Utilities

Some ad hoc utilities for analyzing FHIR resources. Requires msgpack and tqdm packages.

pack.py

The following scripts use msgpack for faster loading of resources (only a few seconds on 1.5M resources). Resources are assumed to be grouped into directories, one resource per JSON file. pack.py is used to pack these resources into a single msgpack-formatted file.

To pack all resources in a directory named CARRIER:

python pack.py CARRIER

search.py

Searches all packed resources for all instances of a given key, and returns all found paths along with unique values for the key (and companion key).

To find all instances of system and see found system/code pairs in CARRIER resources:

python search.py system code CARRIER

analyze.py

Performs some simple analysis of the structure and values within a pack of resources.

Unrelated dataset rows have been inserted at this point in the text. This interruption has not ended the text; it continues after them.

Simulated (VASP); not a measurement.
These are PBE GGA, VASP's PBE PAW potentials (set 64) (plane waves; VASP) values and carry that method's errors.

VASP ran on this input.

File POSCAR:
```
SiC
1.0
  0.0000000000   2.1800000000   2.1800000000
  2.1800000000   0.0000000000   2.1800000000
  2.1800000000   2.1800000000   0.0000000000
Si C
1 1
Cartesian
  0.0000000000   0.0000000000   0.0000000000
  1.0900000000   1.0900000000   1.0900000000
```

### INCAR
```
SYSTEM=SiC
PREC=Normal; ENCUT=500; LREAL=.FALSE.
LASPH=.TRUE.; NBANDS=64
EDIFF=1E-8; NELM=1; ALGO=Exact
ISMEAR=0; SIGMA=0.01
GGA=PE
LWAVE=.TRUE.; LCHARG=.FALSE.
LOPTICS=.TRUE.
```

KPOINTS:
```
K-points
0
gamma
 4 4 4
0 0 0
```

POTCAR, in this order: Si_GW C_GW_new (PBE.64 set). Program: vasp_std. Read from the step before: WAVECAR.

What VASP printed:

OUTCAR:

To see all requried and optional properties of extension elements within item elements on CARRIER resources:

$ python analyze.py -d INPATIENT -p item.extension
Required:
 - url (71)
 - valueQuantity (71)
Optional:

To see all encountered url values in extension elements of the base resource of INPATIENT resources:

$ python analyze.py -d INPATIENT -p extension -a url
Required:
 - https://bluebutton.cms.gov/resources/variables/clm_pass_thru_per_diem_amt (5071)
 - https://bluebutton.cms.gov/resources/variables/clm_pps_cptl_dsprprtnt_shr_amt (5071)
 - https://bluebutton.cms.gov/resources/variables/clm_pps_cptl_excptn_amt (5071)
 - https://bluebutton.cms.gov/resources/variables/clm_pps_cptl_fsp_amt (5071)
 - https://bluebutton.cms.gov/resources/variables/clm_pps_cptl_ime_amt (5071)
 - https://bluebutton.cms.gov/resources/variables/clm_pps_cptl_outlier_amt (5071)
 - https://bluebutton.cms.gov/resources/variables/clm_pps_old_cptl_hld_hrmls_amt (5071)
 - https://bluebutton.cms.gov/resources/variables/clm_tot_pps_cptl_amt (5071)
 - https://bluebutton.cms.gov/resources/variables/fi_num (5071)
 - https://bluebutton.cms.gov/resources/variables/nch_bene_blood_ddctbl_lblty_am (5071)
 - https://bluebutton.cms.gov/resources/variables/nch_bene_ip_ddctbl_amt (5071)
 - https://bluebutton.cms.gov/resources/variables/nch_bene_pta_coinsrnc_lblty_amt (5071)
 - https://bluebutton.cms.gov/resources/variables/nch_drg_outlier_aprvd_pmt_amt (5071)
 - https://bluebutton.cms.gov/resources/variables/nch_ip_ncvrd_chrg_amt (5071)
 - https://bluebutton.cms.gov/resources/variables/nch_ip_tot_ddctn_amt (5071)
 - https://bluebutton.cms.gov/resources/variables/nch_profnl_cmpnt_chrg_amt (5071)
 - https://bluebutton.cms.gov/resources/variables/prpayamt (5071)
Optional:
 - https://bluebutton.cms.gov/resources/variables/clm_mdcr_non_pmt_rsn_cd (78)
 - https://bluebutton.cms.gov/resources/variables/dsh_op_clm_val_amt (2869)
 - https://bluebutton.cms.gov/resources/variables/ime_op_clm_val_amt (2104)

tree.py

Performs larger-scale analysis of the structure within multiple packs of resources. The result is a JSON tree structure with statistics for each property stratified by profile, with along unique (scalar) values of system, code, and url. See summary.json for the output. The script utilizes multiple cores with multiprocessing.

$ python tree.py CARRIER INPATIENT PDE > summary.json

The --count option is useful when debugging to limit how many resources are analyzed per profile type.

extract_profile.py

Processes the output of tree.py to produce output for a given profile containing the tree of properties along with observed cardinalities. Observed values of system, code, and url from tree.py are output if there are between 1 and 25 of such values to capture common coding systems and extensions. See CARRIER_profile.txt, PDE_profile.txt and INPATIENT_profile.txt for the output.

$ cat summary.json | python extract_profile.py CARRIER > CARRIER_profile.txt

The resulting files were manually edited to remove uninteresting collections of values, and then run through an online unicode tree generator for beautification. The results can be found at CARRIER_tree.txt, PDE_tree.txt and INPATIENT_tree.txt.